This paper presents the mathematical formulation and numerical results of two-phase fluid flow and rock deformations in fractured hydrocarbon reservoirs using the dual-porosity poroelastic approach. Deviating from traditional single-phase models, the wetting and nonwetting fluids, typically water and oil, are considered as immiscible liquids resident in the interacting fractures and matrix blocks of deformable formations. In addition, the developed governing equations follow rigorous volume fraction basis, instead of being proposed via phenomenological intuitions adopted in many existing dual-porosity models. The significance of this approach rests on its ability to include additional components of fluids as well as solids, as they may be needed in the actual reservoir simulation.
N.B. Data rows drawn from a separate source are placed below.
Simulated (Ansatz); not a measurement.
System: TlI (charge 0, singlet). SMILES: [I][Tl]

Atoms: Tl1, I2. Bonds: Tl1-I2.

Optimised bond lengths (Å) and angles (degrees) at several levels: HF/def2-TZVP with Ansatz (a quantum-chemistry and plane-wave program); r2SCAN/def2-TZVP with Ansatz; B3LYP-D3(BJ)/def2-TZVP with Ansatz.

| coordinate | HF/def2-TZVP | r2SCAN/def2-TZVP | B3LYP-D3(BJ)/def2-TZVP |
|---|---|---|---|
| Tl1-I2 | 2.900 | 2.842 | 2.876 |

To a certain degree, all hydrocarbon reservoirs contain natural fractures. The study of two-phase fluid flow through fractured and deformable porous media is, therefore, an important issue directly associated with the quality of energy resources recovery (petroleum, natural gas, geothermal water and steam) and environmental protection (chemical contamination in groundwater aquifers, and in partially saturated vadose zones). For the former field, attention focuses on identifying the fluid displacement between the wetting and nonwetting phases. For example, in the case that water is a wetting fluid, imbibition becomes a more crucial process to flush the residual oil trapped in the porous matrix. For the fractured reservoirs, the imbibition is reduced significantly by the presence of natural fractures which dominate the drainage process. As a result, the fracture-matrix interaction cannot be neglected due to its substantial impact on production (Barenblatt, et al., 1960; Warren and Root, 1963).

Traditional views about fluid flow in porous media often neglects other factors, such as thermal, or chemical mechanisms. Even though they may not be dominant driving forces for hydrocarbon recovery, omitting them frequently results in costly planning and prediction errors. In petroleum engineering, the flow-deformation coupling has revealed phenomena more complex than reservoir compaction, and has proved to have considerable impact on production (Lewis and Sukirman, 1993a; Finol and Ali, 1975). These phenomena are attributed to the well-known poroelastic effect (Blot, 1941).

The coupled poroelastic effects for homogeneous (single-porosity) and heterogeneous media (dualporosity) have been investigated extensively during the past; however, primary focus has been in the areas related to single-phase fluid (Noorishad, et al., 1982; Khaled et al., 1984; Elsworth and Bai; 1992; Ghafouri and Lewis, 1996, Bai and Abousleiman, 1997). Since two-phase, or multiphase fluids are common in practical situations, more recent efforts are shifting to examine the coupled phenomena involving two or multiple immiscible fluids in deformable and/or fractured reservoirs (Li, et al., 1990; Schrefier and Zhang, 1993; Lewis and Sukirman, 1993b).

A literature search on the state of the art in modeling two-phase fluid flow in deformable fractured porous media using the concept of two-phase dual-porosity poroelasticity reveals that only one relevant paper appears to be available (Lewis and Ghafouri, 1997). However, Lewis and Ghafouri (1997)'s approach was based on physical intuition, rather than theoretical derivation. On the other hand, the single-porosity model for two-phase flow in deformable porous media by Liet al. (1990) was derived from fundamental conservations of mass and momentum. Extension os this theoretical model to the dual-porosity media is feasible.